Dubbin graduated from the Master’s Program of Experimentation in Art and Politics (SPEAP) at SciencesPo in Paris and received a BA in Moving Image Arts from the College of Santa Fe. Davidson earned a BA in Studio Arts from the University of New Mexico, Albuquerque, and an MFA from the Milton Avery Graduate School of the Arts at Bard College. Their work has been exhibited at the Pulitzer Foundation in St. Louis, the Living Art Museum in Reykjavík, SculptureCenter in New York, and Henie Onstad Kunstsenter in Norway and has been covered by the New York Times, Cabinet Magazine, and the New Yorker.

Lisa Corinne Davis, BFA ’80, is an artist whose paintings and works on paper involve intricate layers of color and form that evoke the structures and narratives of maps. She describes this “inventive geography” as expressing the complex connections between “race, culture, and history.” After earning her undergraduate degree from Pratt, she received an MFA from Hunter College. Her solo shows have included exhibits at June Kelly Gallery, Gerald Peters Gallery, and Zolla/Lieberman Gallery, and her work is in the collections of the Museum of Modern Art, J. Paul Getty Museum, and Victoria and Albert Museum. She was also featured in the landmark 2015 exhibition Represent: 200 Years of African American Art at the Philadelphia Museum of Art. She is a longtime arts educator, including at the Yale University School of Art and currently at Hunter College as a professor, co-director of the MFA program, and head of painting.

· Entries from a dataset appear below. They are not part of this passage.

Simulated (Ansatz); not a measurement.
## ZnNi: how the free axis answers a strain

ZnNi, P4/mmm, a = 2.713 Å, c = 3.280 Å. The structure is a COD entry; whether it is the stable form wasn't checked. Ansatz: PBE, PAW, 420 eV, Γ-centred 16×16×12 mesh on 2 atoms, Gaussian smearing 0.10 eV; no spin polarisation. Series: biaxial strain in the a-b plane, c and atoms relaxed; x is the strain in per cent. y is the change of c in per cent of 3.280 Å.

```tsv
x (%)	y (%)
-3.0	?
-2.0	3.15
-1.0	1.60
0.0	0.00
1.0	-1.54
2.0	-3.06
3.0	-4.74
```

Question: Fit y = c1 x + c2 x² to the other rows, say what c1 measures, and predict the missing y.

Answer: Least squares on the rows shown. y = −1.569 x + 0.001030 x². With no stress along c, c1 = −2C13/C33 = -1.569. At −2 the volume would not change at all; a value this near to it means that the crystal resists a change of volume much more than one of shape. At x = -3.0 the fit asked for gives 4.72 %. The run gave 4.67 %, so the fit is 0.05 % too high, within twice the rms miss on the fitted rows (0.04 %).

The interdisciplinary art created by Maria Gaspar, BFA ’02, uses installation, sound, performance, and sculpture to consider social justice issues, particularly related to incarceration. For instance, the 2012-16 96 Acres Project featured a series of community-engaged art projects involving performance, video, and sound to examine the impact of incarceration at Chicago’s Cook County Jail, while the ongoing Radioactive: Stories from Beyond the Wall communicates the experiences within the jail through radio broadcasts and visual projections. Following her undergraduate studies at Pratt, Gaspar earned an MFA from the University of Illinois at Chicago. Her work has been exhibited at MoMA PS1, the San José Museum of Art, Contemporary Arts Museum Houston, and Jack Shainman Gallery. She is an associate professor of contemporary practices at the School of the Art Institute of Chicago.